Extraordinary apology leaves Norway’s white-collar crime unit facing lawsuits

Norway’s white-collar crime unit (Økokrim) suffered an enormous loss of prestige this week and now faces being sued itself. After prosecuting alleged tax evasion at drilling rig company Transaocean for the past 11 years, Økokrim dropped the case entirely and issued an extraordinary apology for the trouble it had caused for the defendants involved.

“They have been acquitted and should be viewed as not guilty,” conceded Økokrim’s chief, Trond Eirik Schea. He also has decided to drop Økokrim’s appeal of the court ruling that acquitted Transocean, tax adviser Klaus Klausen of Ernst & Young, two other advisers and Arcade Drilling.

Newspaper Dagens Næringsliv (DN), which has followed the case for more than a decade, reported that Schea based his decision on “an overall evaluation” of the case and the resources involved in continuing to pursue it.

The decision came after Økokrim’s main prosecutor on the case, Morten Eriksen, had been accused of conflicts of interest in the case and of being on a “crusade” against Transocean. Økokrim’s appeal of the acquittal was supposed to go to trial this month, but Eriksen was abruptly taken off the case and now the entire appeal has been withdrawn.

Eriksen had also been accused by one of the acquitted defendants, Oslo tax attorney Sverre Koch, of dereliction of duties. Police dropped an investigation against Eriksen but Norway’s top state prosecutor had criticized Eriksen, and his removal from the case just before the appeals trial was to get underway came after demands for such from defense attorneys on Transocean’s side.

‘Uncertain’ outcome of an appeal
Schea pointed to the acquittals issued by an Oslo court and noted that uncertainty over the outcome of an appeal, and the amount of resources needed to mount it, figured into his decision to drop the entire case and apologize to those charged. Asked whether he still had confidence in Eriksen, who’s been a high-profile Økokrim prosecutor for years, Schea responded that “I have confidence in all my colleagues.”

He refused to comment, however, on how Økokrim staff was taking the decision to drop the Transocean case, whether he was reacting to all the criticism about Økokrim’s alleged “crusade” against the company or whether he’d been pressured by state prosecutors to drop the case. Asked to respond to claims he should resign himself for not halting the case earlier, he told DN he hadn’t thought about that.

Klausen had been under indictment for five years, charged with tax evasion in connection with how drilling rig revenues were handled internally at Transocean. Prosecutor Eriksen of Økokrim had characterized its huge case against Transocean, Klausen and others charged as unprecedented in terms of its size and scope.

‘Nightmare over’
Eriksen and colleagues at Økokrim had claimed they could prove that the defendants had evaded taxation on as much as NOK 11 billion in connection with the operations and internal sales of 12 drilling rigs. They failed to do so and now Klausen and others involved appear likely to seek compensation themselves.

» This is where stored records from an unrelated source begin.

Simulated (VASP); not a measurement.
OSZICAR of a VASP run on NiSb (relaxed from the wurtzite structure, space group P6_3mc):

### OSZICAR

“My client’s life’s nightmare is over,” Klausen’s defense attorney, Berit Reiss-Andersen, told DN. She said the ultimate victory over Økokrim was “bittersweet,” however, “because this has been an unnecessary and lengthy ordeal for my client.” She noted that everyone charged had suffered professionally and suffered a loss of integrity. She said it was hard to even imagine “what it means for a grown man to have the last 10 years of his career destroyed. So even though he now can be seen as innocent, he already has served a considerable sentence.”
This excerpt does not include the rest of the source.